EDITOR’S NOTE: Since our story aired, the mayor’s chief of staff, Jordan Elsbury, issued this statement:
“When Mayor Curry ran for office he promised to aggressively invest in every neighborhood throughout our city. He has spent the last 5 years delivering on that promise and our over half a billion in infrastructure spending in our budgets reflects that. The Mayor is also committed to downtown, which is an economic engine for the entire City and also a neighborhood. We remain committed to investing in every neighborhood and every corner of our city.”
News4Jax will follow up on this story Monday with more information about the budget from the Mayor’s Office.
The News4Jax Trust Index Team is fact-checking a statement made by Jacksonville Mayor Lenny Curry about the millions of dollars he says the city has invested in Jacksonville’s neighborhoods.
When New4Jax asked Thursday how he plans to convince taxpayers to invest in the Lot J development project, the mayor pointed to nearly $200 million of infrastructure investments his administration has made in neighborhoods.
According to Curry, taxpayers should feel comfortable with the city of Jacksonville investing $233 million in direct spending for the Lot J project because the city has already adequately invested in Jacksonville’s communities.

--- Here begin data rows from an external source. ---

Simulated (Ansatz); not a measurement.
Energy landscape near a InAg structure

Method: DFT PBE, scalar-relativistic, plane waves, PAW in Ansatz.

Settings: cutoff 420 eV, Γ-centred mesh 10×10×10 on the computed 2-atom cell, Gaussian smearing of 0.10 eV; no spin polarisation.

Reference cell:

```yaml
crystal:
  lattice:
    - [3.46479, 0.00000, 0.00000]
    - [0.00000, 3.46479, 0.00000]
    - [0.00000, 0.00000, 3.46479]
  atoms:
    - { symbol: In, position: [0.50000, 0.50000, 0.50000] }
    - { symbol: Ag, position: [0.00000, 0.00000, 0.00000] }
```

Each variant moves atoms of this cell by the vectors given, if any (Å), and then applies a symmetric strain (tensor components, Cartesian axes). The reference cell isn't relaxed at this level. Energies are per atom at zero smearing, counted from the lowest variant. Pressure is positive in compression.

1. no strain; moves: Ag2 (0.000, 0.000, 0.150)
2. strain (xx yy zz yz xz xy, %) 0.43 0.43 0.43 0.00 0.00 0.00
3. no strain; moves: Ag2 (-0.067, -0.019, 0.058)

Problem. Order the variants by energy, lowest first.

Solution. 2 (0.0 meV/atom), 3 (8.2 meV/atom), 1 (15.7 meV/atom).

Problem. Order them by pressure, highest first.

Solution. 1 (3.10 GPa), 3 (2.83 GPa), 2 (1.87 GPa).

“The infrastructure investments I’ve made as mayor, most recent one, almost $200 million for the year. The year before I got into office the city of Jacksonville invested $20 million in neighborhoods. My first year in office I invested $70 million in neighborhoods. The future years, the last few years, it’s been $100-plus million, this year almost $200 million. So my budgets have represented investments in neighborhoods, we’ve invested in neighborhoods before bringing a downtown project like this,” Curry said.
News4Jax wanted to know how Jacksonville is investing nearly $200 million in neighborhood infrastructure investments in this year’s budget.
Here are the numbers the city sent us to explain the mayor’s statement:
- $21.5 million is being spent on three new fire stations and upgrades to existing fire stations
- $6 million is being invested in the Jacksonville Zoo and the Florida Theatre
- The city earmarked more than $100 million in the northwest quadrant as part of this year’s Capital Improvement Plan (CIP)
- $14 million is being spent for improvements for neighborhood parks, including the development of the Emerald Trail
- The city is committing $47 million to hydrology and resiliency projects throughout the county and hiring a chief resiliency officer
- There is $30 million in annual operational support for UF Health Jacksonville, including $20 million for capital improvements
That’s a total of nearly $239 million.
But an expert familiar with city budgets told the News4Jax Trust Index Team that not every dollar in the capital improvement plan is targeting neighborhood improvements. Many of these projects benefit the city as a whole and are not addressing needs in individual communities, like septic tanks, drainage, sidewalks and blight.
Projects that aren’t clearly neighborhood infrastructure investments include:
- Approximately $40 million for public facilities for things like maintenance and improvements at city-owned buildings.
- Approximately $25 million (of the CIP budget) is for public safety, like fire station maintenance, but again this isn’t an investment in neighborhoods that have been neglected for decades.
- $14 million is for the expansion of the Trail Ridge Landfill.
- $9 million for ash site remediation, (this expenditure relates to a resolution of a lawsuit filed against the city.)
- $5 million for the Jacksonville Zoo, which is a community asset but not an investment in neighborhood infrastructure.
The mayor is also including nearly $1 million for spending to attract development to the old Shipyards site just down the road from the stadium and Lot J.
If you take away those expenditures, News4Jax estimates Mayor Curry’s budget is spending roughly $145 million on neighborhood investments, short of the nearly $200 million he said the city was spending.
The News4Jax Trust index team grades Curry’s statement that the city is spending nearly $200 million on neighborhood investments as “Be Careful.”
Again, while the expenditures do indeed benefit the city, not all of that spending directly addresses specific neighborhood needs especially in those neighborhoods that the city has neglected financially since consolidation in 1968.